Let’s try an example. Say your home is worth $400,000 with a remaining balance of $200,000 on your first mortgage, and your lender is allowing you to access up to 80% of your home’s equity:
$400,000 x 80% = $320,000
$320,000 - $200,00 = $120,000, your max HELOC available after paying off your existing mortgage
It’s important to know that most HELOCs have variable interest rates so they’re subject to change over time. This is dependent on increases or decreases in benchmark interest rates, such as the prime rate. Rate adjustments can be frequent, and they can increase significantly during periods of inflation. To calculate your rate, lenders start off with the prime rate, then increase it depending on your credit profile.
Related: How fixed-rate HELOCs work
Should you replace your mortgage with a HELOC?
Just because your neighbor may have used a HELOC to pay off their mortgage doesn't mean you should follow suit. Many borrowers find themselves playing catch-up on their HELOCs for years. So make sure you understand the ins and outs of this loan before moving forward with your own.
Have questions about a potential HELOC as it relates to your financial situation? Spend some time looking for banks that offer HELOC in the first lien position. There are a number of reputable first lien HELOC lenders that can help.
Is a home equity loan a better option?
Many confuse HELOCs with home equity loans. While both are considered second mortgages, a HELOC is simply more flexible, letting you use your home’s value in the exact amount you need. On the other hand, a home equity loan provides a lump-sum withdrawal.
Another difference: home equity loans are usually issued with a fixed-rate interest charge which prevents any surprise increases in future monthly payments if interest rates were to rise.
Is a cash-out refinance a better option?
You can accomplish similar (HELOC) benefits by considering a cash-out refinance. A cash-out refinance works by writing your existing mortgage into a new mortgage at a higher amount (depending on available equity). This allows you to pay off your current mortgage and receive the difference between the two loans in one lump sum. So you only have one mortgage instead of two, and instead of receiving access to a line of credit, you receive your funds all at once.
Another difference between HELOCs and a cash-out refinance is the way your interest rate works. You’re not stuck with a variable rate as you’d have with a HELOC. Rather you can choose between a fixed-rate or an adjustable-rate mortgage.
Researching loan programs is a great start to understanding loan benefits and disadvantages. Yet, an even better approach is to speak with an expert regarding what makes the most sense for your financial goals.
HELOC down payment
It's possible to use a HELOC as a down payment on your next home. This strategy involves tapping into your current home's equity and carrying multiple mortgages at once. Not all borrowers will benefit from a HELOC down payment, which is why we recommend working with a lender who has your best interest in mind.

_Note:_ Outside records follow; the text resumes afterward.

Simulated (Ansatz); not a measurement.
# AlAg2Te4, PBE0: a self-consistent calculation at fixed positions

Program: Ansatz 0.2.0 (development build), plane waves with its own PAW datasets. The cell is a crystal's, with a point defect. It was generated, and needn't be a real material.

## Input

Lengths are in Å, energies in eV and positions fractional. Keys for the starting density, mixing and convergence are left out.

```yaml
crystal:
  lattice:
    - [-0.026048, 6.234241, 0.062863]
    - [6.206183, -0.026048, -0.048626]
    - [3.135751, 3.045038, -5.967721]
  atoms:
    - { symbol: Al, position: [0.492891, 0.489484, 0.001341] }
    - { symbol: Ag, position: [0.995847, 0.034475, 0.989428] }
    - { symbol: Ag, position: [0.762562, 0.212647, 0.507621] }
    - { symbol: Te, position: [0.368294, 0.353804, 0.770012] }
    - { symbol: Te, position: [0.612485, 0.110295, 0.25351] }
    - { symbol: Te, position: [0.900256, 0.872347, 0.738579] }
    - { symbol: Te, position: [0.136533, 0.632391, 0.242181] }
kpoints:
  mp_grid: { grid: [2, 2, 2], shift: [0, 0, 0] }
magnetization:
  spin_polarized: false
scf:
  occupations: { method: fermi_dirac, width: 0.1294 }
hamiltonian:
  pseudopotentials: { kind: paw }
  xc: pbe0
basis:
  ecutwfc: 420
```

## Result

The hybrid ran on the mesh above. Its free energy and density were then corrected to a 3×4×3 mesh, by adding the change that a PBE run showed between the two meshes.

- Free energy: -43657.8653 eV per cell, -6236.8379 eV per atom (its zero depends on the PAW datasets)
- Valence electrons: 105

Other ways to pay off your mortgage faster
Refinance into a shorter term
Today's historically low rates make now the perfect time to refinance. You could save hundreds of thousands of dollars by refinancing from a 30-year mortgage into a 15-year mortgage. Just imagine how incredible it would be to own your home in half the time!
Make extra principal payments
There's nothing wrong with paying extra principal on your mortgage whenever you come into some extra cash. In fact, doing so regularly could knock down several years of your loan term. Financial experts suggest eliminating high-interest debt and building a well-padded savings account before putting additional funds toward your mortgage.
Get rid of private mortgage insurance (PMI)
PMI is what protects your lender in the event you can no longer make your mortgage payment. But did you know that you can have your PMI removed once your balance drops below 80% of the home's appraised value? That's more money you can use every month to pay off your mortgage!